17 FEBRUARY 2007, Page 11

Mind your language

Someone wrote about 'reeking vengeance' in a letter to me recently, and the author wasn't talking about smell. Then in a newspaper it was 'reaping vengeance'. It's a sure sign of obsolescence when a more familiar word is used in place of a dinosaur. The word that the writers were grasping for was wreak and, apart from vengeance, havoc is often wreaked.

Here a complication enters, for some people like to say 'havoc was wrought', as if wrought were the past participle of wreak. It isn't. It is a past participle of work. The Old English for 'to work' was wyrcan. Its past tense and past participle were worhte, wrohte or several other spellings indicating a coughing sound in the middle. There also used to be a handy letter called yog that did the job later assumed bygh. A 'regular' or 'weak' form of the past tense and past participle, worked was constructed in the 15th century.

We generally use the form worked but are happy to use on occasion a slightly archaic wrought: 'By the hands of the Apostles were many signs and wonders wrought.' In specific senses, wrought is not even archaic, as in wrought iron or overwrought.

So wreak has a perfectly respectable independent history, beginning before the Conquest with the meaning `to drive, press, force'. But by the 9th century it acquired the further meanings of 'give vent or expression to'; `to avenge'; or `to inflict retributive punishment for'. The sense we are looking for — 'to inflict (vengeance etc) on a person' comes along in the days of Caxton, in the late 15th century.

Wreak too once had a 'strong' past tense with forms like wrake, but settled down in the late Middle Ages to wreaked. It has to be admitted that wreck popped up from the 16th-century as a variant of wreak, but this wreck had a merely coincidental form with wreck, which had long since set up shop in the sea disaster department.

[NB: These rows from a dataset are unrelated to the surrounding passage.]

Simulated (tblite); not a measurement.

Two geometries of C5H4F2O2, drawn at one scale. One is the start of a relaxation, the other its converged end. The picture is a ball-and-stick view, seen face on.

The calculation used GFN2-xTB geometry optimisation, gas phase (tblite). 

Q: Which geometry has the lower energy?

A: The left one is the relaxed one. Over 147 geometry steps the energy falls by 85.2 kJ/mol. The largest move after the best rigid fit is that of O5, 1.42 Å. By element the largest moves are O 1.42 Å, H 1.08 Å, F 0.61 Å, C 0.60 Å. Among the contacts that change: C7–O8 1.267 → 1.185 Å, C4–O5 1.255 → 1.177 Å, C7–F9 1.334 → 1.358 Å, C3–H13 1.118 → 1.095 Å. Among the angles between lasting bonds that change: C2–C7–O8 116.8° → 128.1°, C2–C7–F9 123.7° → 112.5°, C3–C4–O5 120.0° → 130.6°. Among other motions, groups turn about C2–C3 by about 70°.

If things were not confused enough already, Wordsworth and Shelley thought that the word in Shakespeare's 'And, like this insubstantial pageant faded,/ Leave not a rack behind' was wreck. 'No wreck of all the pageantry remains,' wrote Wordsworth. 'These ruins soon left not a wreck behind,' wrote Shelley. That is because Edmond Malone changed racke to wrack in his edition of Shakespeare in 1790. Old Shakes meant 'cloud', using rack, a word of Scandinavian origins that are cloudy too but, I am sorry to say, connected to wreak again. Havoc's a different story.